The deduction of the concept of “independence of the judiciary” emerged from a collective reading of Articles 12, 36 and 50. It is sometimes not possible, to deduce the concerned “basic structure” from a plain reading of the provisions of the Constitution. And at times, such a deduction is made, from the all-important silences hidden within those Articles. Therefore, when a plea is advanced raising a challenge on the basis of the violation of the “basic structure” with reference to the “independence of the judiciary”, its rightful understanding is, and has to be, that Articles 12, 36 and 50 on the one hand, and Articles 124, 217 and 222 on the other, (read collectively and harmoniously) constitute the basis thereof.
Article 124A constitutes the edifice of the Constitution (99th Amendment) Act, 2014. The striking down of Article 124A would automatically lead to the undoing of the amendments made to Articles 124, 124B, 124C, 127, 128, 217, 222, 224, 224A and 231. This, for the simple reason, that the latter Articles are sustainable only if Article 124A is upheld. Article 124A (1) provides for the constitution and the composition of the National Judicial Appointments Commission (NJAC). It is composed of the following:
- the Chief Justice of India, Chairperson, ex officio;
- two other senior Judges of Supreme Court, next to the Chief Justice of India – Members, ex officio;
- the Union Minister in charge of Law and Justice – Member, ex officio;
- two eminent persons, to be nominated – Members.
If the inclusion of anyone of the Members of the NJAC is held to be unconstitutional, Article 124A will be rendered nugatory, in its entirety.
Clauses (a) and (b) of Article 124A (1) do not provide an adequate representation to the judicial component in the NJAC. Clauses (a) and (b) of Article 124A(1) are insufficient to preserve the primacy of the judiciary in the matter of selection and appointment of Judges to the higher judiciary (as also transfer of Chief Justices and Judges from one High Court to another). The same are accordingly, violative of the principle of “independence of the judiciary”.

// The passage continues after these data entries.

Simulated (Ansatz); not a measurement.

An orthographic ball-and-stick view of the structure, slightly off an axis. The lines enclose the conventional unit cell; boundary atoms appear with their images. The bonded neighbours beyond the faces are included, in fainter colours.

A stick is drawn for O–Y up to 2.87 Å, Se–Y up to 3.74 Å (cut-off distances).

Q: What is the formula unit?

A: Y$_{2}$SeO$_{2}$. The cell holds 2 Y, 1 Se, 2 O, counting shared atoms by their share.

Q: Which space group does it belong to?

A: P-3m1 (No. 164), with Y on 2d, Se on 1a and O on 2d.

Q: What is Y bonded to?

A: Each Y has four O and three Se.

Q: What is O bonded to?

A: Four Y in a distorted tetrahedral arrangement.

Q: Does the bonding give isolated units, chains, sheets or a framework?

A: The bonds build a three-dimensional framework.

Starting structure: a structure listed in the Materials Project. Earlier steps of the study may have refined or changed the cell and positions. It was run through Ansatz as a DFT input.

Clause (c) of Article 124A (1) is ultra vires the provisions of the Constitution because of the inclusion of the Union Minister in charge of Law and Justice as an ex officio Member of the NJAC. Clause (c) of Article 124A (1), in my view, impinges upon the principles of “independence of the judiciary”, as well as, “separation of powers”.
Clause (d) of Article 124A (1) which provides for the inclusion of two “eminent persons” as Members of the NJAC is ultra vires the provisions of the Constitution, for a variety of reasons. The same has also been held as violative of the “basic structure” of the Constitution.
In the above view of the matter, I am of the considered view, that all the clauses (a) to (d) of Article 124A (1) are liable to be set aside. The same are accordingly struck down. In view of the striking down of Article 124A (1), the entire Constitution (99th Amendment) Act, 2014 is liable to be set aside.
I have concluded, that with the setting aside of the impugned Constitution (99th Amendment) Act, 2014, the provisions of the Constitution sought to be amended thereby, would automatically revive, and the status quo ante would stand restored.
The National Judicial Appointments Commission Act, 2014 inter alia emanates from Article 124C. It has no independent existence in the absence of the NJAC, constituted under Article 124A (1). Since Articles 124A and 124C have been set aside, as a natural corollary, the National Judicial Appointments Commission Act, 2014 is also liable to be set aside; the same is accordingly hereby struck down.
ORDER OF THE COURT
- The prayer for reference to a larger Bench and for reconsideration of the Second and Third Judges cases is rejected.
- The Constitution (Ninety-ninth Amendment) Act, 2014 is declared unconstitutional and void.
- The National Judicial Appointments Commission Act, 2014, is declared unconstitutional and void.
- The system of appointment of Judges to the Supreme Court, and Chief Justices and Judges to the High Courts; and transfer of Chief Justices and Judges of High Courts from one High Court, to another, as existing prior to the Constitution (Ninety-ninth Amendment) Act, 2014 (called the “collegium system”), is declared to be operative.
- To consider introduction of appropriate measures, if any, for an improved working of the “collegium system”, list on 3.11.2015.
The manner in which Articles 124 and 217 were interpreted by this Court, emerges principally from three-Constitution Bench judgments of this Court, which are now under pointed consideration. The first judgment was rendered, by a seven-Judge Bench, by a majority of 4:3, in the First Judges case on 30.12.1981.
By a majority of 7:2, a nine-Judge Bench of this Court, in the Second Judges case, overruled the judgment in the First Judges case. The instant judgment was rendered on 6.10.1993. Consequent upon doubts having arisen with the Union of India, about the interpretation of the Second Judges case, the President of India, in exercise of his power under Article 143, referred nine questions to the Supreme Court, for its opinion. A nine-Judge Bench answered the reference unanimously, on 28.10.1998.